“Un”defining Family - Stepping into Reality
The notion of family has evolved beautifully throughout the years.
With or without intention, we are breaking away from the idea that the nuclear family is the symbol of tribal perfection.
The Nuclear Family, also known as the heteronormative narrative of the blissfully committed mom and dad, with their 2.5 kids, along with a dog, nestled in quiet contentment behind a non descriptive white picket fence.
This image rings a bell as we were all quietly pressured to fit this “standard” family portrait.
All smiles, no problems, and a perfectly manicured front lawn, as per the portraits on the packaging of Tupperware recently purchased.

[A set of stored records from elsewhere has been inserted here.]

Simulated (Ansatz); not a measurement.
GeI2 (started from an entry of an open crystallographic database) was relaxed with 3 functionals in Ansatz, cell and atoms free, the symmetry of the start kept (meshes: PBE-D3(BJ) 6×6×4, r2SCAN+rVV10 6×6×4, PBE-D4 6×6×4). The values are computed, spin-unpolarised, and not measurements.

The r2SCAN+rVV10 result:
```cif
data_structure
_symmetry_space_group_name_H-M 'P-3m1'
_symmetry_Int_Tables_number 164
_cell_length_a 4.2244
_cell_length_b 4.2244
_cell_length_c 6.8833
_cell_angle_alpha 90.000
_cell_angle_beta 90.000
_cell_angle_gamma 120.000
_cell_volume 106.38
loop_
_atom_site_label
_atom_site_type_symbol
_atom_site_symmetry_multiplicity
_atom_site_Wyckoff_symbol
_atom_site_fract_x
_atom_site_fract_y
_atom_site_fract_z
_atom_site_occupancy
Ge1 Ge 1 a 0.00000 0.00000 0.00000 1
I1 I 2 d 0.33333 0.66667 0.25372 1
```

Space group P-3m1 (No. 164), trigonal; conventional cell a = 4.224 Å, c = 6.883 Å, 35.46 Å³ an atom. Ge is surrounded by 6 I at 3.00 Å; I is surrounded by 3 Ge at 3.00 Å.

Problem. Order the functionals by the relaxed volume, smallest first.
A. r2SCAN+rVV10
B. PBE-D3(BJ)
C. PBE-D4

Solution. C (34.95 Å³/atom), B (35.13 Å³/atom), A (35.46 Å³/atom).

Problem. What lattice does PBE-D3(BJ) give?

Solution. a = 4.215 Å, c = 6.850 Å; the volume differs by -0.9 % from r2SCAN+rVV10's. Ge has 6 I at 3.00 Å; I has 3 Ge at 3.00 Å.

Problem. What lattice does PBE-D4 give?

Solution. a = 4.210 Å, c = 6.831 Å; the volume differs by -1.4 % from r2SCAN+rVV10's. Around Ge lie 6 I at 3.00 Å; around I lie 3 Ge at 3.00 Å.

What were the origins of this familial “ideal?” Who decided what it should look like? Especially given this… ever so specific model.
There’s nothing wrong with idealizing family. It’s not like having a picture perfect family is hurting anyone…
There was always something suspicious about those plastic smiles and perfectly coordinated outfits.There are many issues, when society nurtures the expectation that fits fluid, complicated and flawed individuals, many with eccentricities and quirks, not to mentioned unresolved traumas and prickly past lives, into a model of someone’s version of perfection.
Everyone immediately feels inadequate.
Authenticity falls short, so we all attempt to live up to the portrait, necessarily hiding behind facades, creating fictional narratives of familial excellence.
What’s wrong with setting a standard? Is it not better to have something that perpetuates a norm?
Better than accepting the individuals within your family for who they are, and what they bring?
No. I don’t think the former is the better alternative.
Individuality and uniqueness is lost as each person hides self in order to fit into the “standard” script, allotted. Rarely questioning why it’s so much more important to follow the script than to embrace who they each are.
Too many, never understanding why the idea of simply being, who you are as you are, created anxiety and triggered shame.
At least, for a large majority of us.
In truth, family has always been more complicated and nuanced than the plastic smiles on the commercial family portraits.
When it comes to real family portraits. No two are the same.
Some of us born into families, while others who had a say. Families with two dads, two moms, a mom and dad, or one of each…or more of each, none of each, an assigned guardian, who knows, take your pick.
All portraits, true portraits, that met the ideal in some ways and fell short in others.
Yeah, I guess I can see how setting a bar on the “perfect” family makes it hard for people to create room for their own lived definitions.
We are each shaped by this notion of family, as well as our degrees of separation from this "norm."
The unmerited benchmark by which we all have, at some point or another, evaluated our own lived experience.
No matter our circumstances, or how far we fell from the fictitious ideal, realize how our lived experiences of family moulded and shaped us, in ways we appreciate, as well as in ways we would rather choose to forget.
We are who we are, notably because the experience our families provided us.
Whoever they are, or were, wherever they are, or might be now.
I would not be who I am, were it not for the family that chance decided I would be born into.
No matter if those relationships are maintained or are dissolved, we all have the choice to honour the way life’s version of family translated for each of us.
If only for what those experiences made of us.
When creating your own families, give yourself permission to build a foundation that best reflects each of you.
Make that choice.
We have the capacity to draw meaning as it suits us.
Treat family as a blank canvas, each moment creating meaning, appreciating the colours and clashes that each individual brings to the fold.
Family is what you make of it, and also, what it once made of you.